Sometimes the most helpful key to horse safety in the barn is to use your powers of observation--look in every nook and cranny with an objective eye. Consider the horse as an inquisitive creature whose job it is, other than to eat and lounge, to investigate the world in which he lives. If he can stick his nose or leg into it, assume that he will.
One of the first places to survey is all doors, gates and latches. Check for sharp projections associated with these areas. For example, protruding lengths of bolts easily lacerate horse skin. Make sure doors close securely and no gaps remain between posts and walls and the gate or door. Provide sufficient space, at least four feet, for a horse to pass through safely.
Cleanliness and organization are key elements to safe horse keeping. Keep aisles clear of obstructions and debris--hoses should be hung properly and wheelbarrows, rakes and other implements parked away from horse contact. Secure trash in metal containers that prevent varmint and rodent access. Just as it is good practice to minimize loud noises or sudden movements when working around horses, dogs should be kept under control to avoid startling a horse.
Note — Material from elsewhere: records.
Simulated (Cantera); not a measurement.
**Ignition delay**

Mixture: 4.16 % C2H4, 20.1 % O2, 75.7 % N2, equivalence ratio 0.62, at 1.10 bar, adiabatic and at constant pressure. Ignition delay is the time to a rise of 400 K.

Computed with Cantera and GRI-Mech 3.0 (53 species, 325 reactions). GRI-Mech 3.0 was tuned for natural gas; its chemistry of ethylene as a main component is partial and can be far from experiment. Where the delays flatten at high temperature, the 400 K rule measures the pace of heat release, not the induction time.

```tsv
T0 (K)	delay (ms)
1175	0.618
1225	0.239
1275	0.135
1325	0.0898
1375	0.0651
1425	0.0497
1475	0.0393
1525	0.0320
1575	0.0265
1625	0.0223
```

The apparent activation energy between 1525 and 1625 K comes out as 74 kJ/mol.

If using crossties, these are best secured to the wall using breakable material such as baling twine. Safety-release straps are useful, but be aware that if the release mechanism is connected to the halter, it may be impossible to reach in the presence of a panicking horse.
Provide good traction in aisleways, wash areas, and stalls.
Place feed containers and water systems at sufficient height so they won’t entangle horse legs.
Electricity is an essential component of horse facilities and it poses its own set of hazards:
- Sheath exposed electrical wires in PVC or metal pipe to prevent probing horse mouths from biting into it.
- Mount light bulbs high enough to be out of reach of even a rearing horse. Bulbs are best shielded within a metal cage.
- Water heaters should be well grounded and checked periodically to ensure that no current is passing through that causes shock to the horse.
- Extension cords should not be run along or across trafficked areas in the barn aisles or in wet areas.
Routinely check fencing and repair broken, missing or loose boards and wires in paddocks and pastures so a horse doesn’t incur an injury.
Following these simple guidelines can prevent many accidents that often occur in horse facilities.